Commit 8cb1ae19 authored Nov 01, 2021 by Linus Torvalds

Merge tag 'x86-fpu-2021-11-01' of git://git.kernel.org/pub/scm/linux/kernel/git/tip/tip

Pull x86 fpu updates from Thomas Gleixner:

 - Cleanup of extable fixup handling to be more robust, which in turn
   allows to make the FPU exception fixups more robust as well.

 - Change the return code for signal frame related failures from
   explicit error codes to a boolean fail/success as that's all what the
   calling code evaluates.

 - A large refactoring of the FPU code to prepare for adding AMX
   support:

      - Distangle the public header maze and remove especially the
        misnomed kitchen sink internal.h which is despite it's name
        included all over the place.

      - Add a proper abstraction for the register buffer storage (struct
        fpstate) which allows to dynamically size the buffer at runtime
        by flipping the pointer to the buffer container from the default
        container which is embedded in task_struct::tread::fpu to a
        dynamically allocated container with a larger register buffer.

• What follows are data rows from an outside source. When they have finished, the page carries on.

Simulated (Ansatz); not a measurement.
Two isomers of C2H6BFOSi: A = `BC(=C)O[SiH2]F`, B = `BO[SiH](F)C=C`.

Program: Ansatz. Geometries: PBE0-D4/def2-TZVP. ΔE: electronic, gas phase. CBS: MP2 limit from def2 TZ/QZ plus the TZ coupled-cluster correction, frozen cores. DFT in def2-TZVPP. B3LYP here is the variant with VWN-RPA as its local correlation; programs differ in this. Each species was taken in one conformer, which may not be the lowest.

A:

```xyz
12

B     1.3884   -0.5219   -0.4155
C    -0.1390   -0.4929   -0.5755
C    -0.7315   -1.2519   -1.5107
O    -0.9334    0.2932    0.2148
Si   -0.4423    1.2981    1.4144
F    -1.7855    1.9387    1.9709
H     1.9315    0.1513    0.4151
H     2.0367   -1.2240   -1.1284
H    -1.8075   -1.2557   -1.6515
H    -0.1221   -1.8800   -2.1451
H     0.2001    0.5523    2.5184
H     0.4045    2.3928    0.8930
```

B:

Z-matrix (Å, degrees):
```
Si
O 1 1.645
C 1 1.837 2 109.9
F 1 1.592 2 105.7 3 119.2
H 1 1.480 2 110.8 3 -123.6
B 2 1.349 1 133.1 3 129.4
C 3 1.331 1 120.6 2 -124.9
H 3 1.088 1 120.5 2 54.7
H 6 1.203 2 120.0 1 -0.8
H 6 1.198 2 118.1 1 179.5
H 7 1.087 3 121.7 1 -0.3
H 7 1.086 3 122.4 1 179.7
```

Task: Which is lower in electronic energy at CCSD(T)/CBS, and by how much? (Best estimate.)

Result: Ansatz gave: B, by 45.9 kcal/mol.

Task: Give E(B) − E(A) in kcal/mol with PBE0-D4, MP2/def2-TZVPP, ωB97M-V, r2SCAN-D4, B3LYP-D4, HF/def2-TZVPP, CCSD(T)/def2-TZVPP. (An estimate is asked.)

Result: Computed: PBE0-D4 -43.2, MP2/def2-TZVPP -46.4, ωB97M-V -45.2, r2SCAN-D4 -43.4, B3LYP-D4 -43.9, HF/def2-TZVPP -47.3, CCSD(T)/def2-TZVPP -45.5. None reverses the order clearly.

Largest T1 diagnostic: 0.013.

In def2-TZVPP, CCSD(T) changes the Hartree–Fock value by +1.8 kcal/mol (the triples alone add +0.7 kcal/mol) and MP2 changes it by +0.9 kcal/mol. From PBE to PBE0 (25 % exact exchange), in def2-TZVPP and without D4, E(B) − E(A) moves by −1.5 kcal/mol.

      - Convert the code over to the new fpstate mechanism.

      - Consolidate the KVM FPU handling by moving the FPU related code
        into the FPU core which removes the number of exports and avoids
        adding even more export when AMX has to be supported in KVM.
        This also removes duplicated code which was of course
        unnecessary different and incomplete in the KVM copy.

      - Simplify the KVM FPU buffer handling by utilizing the new
        fpstate container and just switching the buffer pointer from the
        user space buffer to the KVM guest buffer when entering
        vcpu_run() and flipping it back when leaving the function. This
        cuts the memory requirements of a vCPU for FPU buffers in half
        and avoids pointless memory copy operations.

        This also solves the so far unresolved problem of adding AMX
        support because the current FPU buffer handling of KVM inflicted
        a circular dependency between adding AMX support to the core and
        to KVM. With the new scheme of switching fpstate AMX support can
        be added to the core code without affecting KVM.

      - Replace various variables with proper data structures so the
        extra information required for adding dynamically enabled FPU
        features (AMX) can be added in one place

 - Add AMX (Advanced Matrix eXtensions) support (finally):

   AMX is a large XSTATE component which is going to be available with
   Saphire Rapids XEON CPUs. The feature comes with an extra MSR
   (MSR_XFD) which allows to trap the (first) use of an AMX related
   instruction, which has two benefits:

    1) It allows the kernel to control access to the feature

    2) It allows the kernel to dynamically allocate the large register
       state buffer instead of burdening every task with the the extra
       8K or larger state storage.

   It would have been great to gain this kind of control already with
   AVX512.

   The support comes with the following infrastructure components:

    1) arch_prctl() to
        - read the supported features (equivalent to XGETBV(0))
        - read the permitted features for a task
        - request permission for a dynamically enabled feature

       Permission is granted per process, inherited on fork() and
       cleared on exec(). The permission policy of the kernel is
       restricted to sigaltstack size validation, but the syscall
       obviously allows further restrictions via seccomp etc.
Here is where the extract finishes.